Indian Steel Companies to Ramp Up Iron-Ore Imports


Indian steel companies, faced with a domestic shortage of iron ore, are cranking up imports to capitalize on international prices that are near two-year lows.

While certain to be welcomed by global iron-ore miners, the rise in Indian imports is unlikely to have a lasting impact on international prices, given slowing demand from China and an expanding supply.

JSW Steel, one of India's largest steel producers, will import 500,000 metric tons of high-grade ore in July-August from South Africa, Canada and Australia, at a landed price of around $91.5 a ton, after paying a 2.5% import tax, according to people with direct knowledge of the purchases.

The price for ore with 62% iron content delivered to China's Tianjin port, a regional benchmark, was $89.3 a ton Tuesday, according to The Steel Index, far below the $139.7 a ton seen in early December last year. Iron ore is a key ingredient in steel.

JSW Steel also plans to import 500,000 tons of iron ore from October to December, the people said.

Separately, Tata Steel Ltd., one of India's top steel producers, recently imported around 140,000 tons of iron ore in two separate shipments, according to a person familiar with the matter.

A JSW Steel executive, who declined to be identified, said these were the company's first iron-ore imports this year and that it had never imported such large volumes.

Basant Poddar, vice chairman of Federation of Indian Mineral Industries, said he expected total Indian imports to reach 10 million-15 million tons this financial year ending in March, compared with 500,000 tons last year. He said it made sense for port-based steel plants to import high-grade ores as the imported price was nearly comparable to lower-grade Indian ores.

Further out, imports could accelerate.

"Recent plans to increase Indian imports of iron ore show that India will be increasingly reliant on commodities from other countries, which is likely to be an upside risk to iron ore and other hard commodity prices," said Paul Bloxham, HSBC's chief economist for Australia and New Zealand.

India's pressing need for infrastructure and housing means its demand for iron ore and other hard commodities is likely to get much stronger when such investment materializes, he said.

"The recent change of government means there is more optimism about India's investment outlook than there has been in a number of years," he said.

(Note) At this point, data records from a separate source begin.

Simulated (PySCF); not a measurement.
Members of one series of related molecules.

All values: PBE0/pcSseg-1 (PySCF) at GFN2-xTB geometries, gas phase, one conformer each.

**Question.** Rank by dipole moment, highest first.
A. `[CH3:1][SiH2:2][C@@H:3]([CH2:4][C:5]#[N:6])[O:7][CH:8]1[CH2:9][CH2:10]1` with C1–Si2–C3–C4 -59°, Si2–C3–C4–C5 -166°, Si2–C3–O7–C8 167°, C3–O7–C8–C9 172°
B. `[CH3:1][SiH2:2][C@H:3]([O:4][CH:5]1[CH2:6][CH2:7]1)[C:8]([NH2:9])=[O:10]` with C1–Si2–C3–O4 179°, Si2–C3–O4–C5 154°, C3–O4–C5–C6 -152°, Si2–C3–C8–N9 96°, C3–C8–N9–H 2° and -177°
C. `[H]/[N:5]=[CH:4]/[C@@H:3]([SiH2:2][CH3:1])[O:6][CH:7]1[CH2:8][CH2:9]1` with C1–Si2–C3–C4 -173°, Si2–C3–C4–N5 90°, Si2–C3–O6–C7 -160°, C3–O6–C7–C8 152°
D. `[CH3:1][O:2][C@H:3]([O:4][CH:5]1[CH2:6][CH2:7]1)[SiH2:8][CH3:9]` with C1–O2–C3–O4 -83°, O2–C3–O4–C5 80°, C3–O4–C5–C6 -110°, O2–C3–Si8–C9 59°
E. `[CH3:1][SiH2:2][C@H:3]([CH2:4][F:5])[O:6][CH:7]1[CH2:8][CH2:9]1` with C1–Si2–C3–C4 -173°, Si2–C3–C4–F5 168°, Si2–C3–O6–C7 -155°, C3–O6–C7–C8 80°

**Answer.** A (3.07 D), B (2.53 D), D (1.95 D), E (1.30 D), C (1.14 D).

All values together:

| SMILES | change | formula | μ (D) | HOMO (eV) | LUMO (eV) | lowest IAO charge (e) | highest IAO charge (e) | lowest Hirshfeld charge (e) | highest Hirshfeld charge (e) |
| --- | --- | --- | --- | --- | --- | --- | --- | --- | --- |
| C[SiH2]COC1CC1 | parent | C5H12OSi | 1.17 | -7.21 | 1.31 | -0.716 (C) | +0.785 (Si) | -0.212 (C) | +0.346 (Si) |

Domestic steel producers have approached the new Bhartiya Janata Party-led government about scrapping a 2.55% import tax on iron ore, said an industry executive. The government is due to release its first budget in July.

Helen Lau, senior analyst with UOB Kay Hian, said India's imports may only have a marginal effect on prices, at least in the short-term. She pointed out that India's imports are tiny compared to China's. In 2013, China imported 819 million tons of iron ore and it has more than 100 million tons stockpiled at its ports, she noted.

India's domestic iron-ore production is expected to fall by 7% to around 125 million tons this financial year. A majority of mines in two key provinces—Karnataka and Goa—have yet to resume normal operations despite a partial lifting of court-ordered mining bans.

Domestic output has been hit also by a Supreme Court order that a number of mines in the mineral-rich eastern state of Orissa must reapply for mining permission.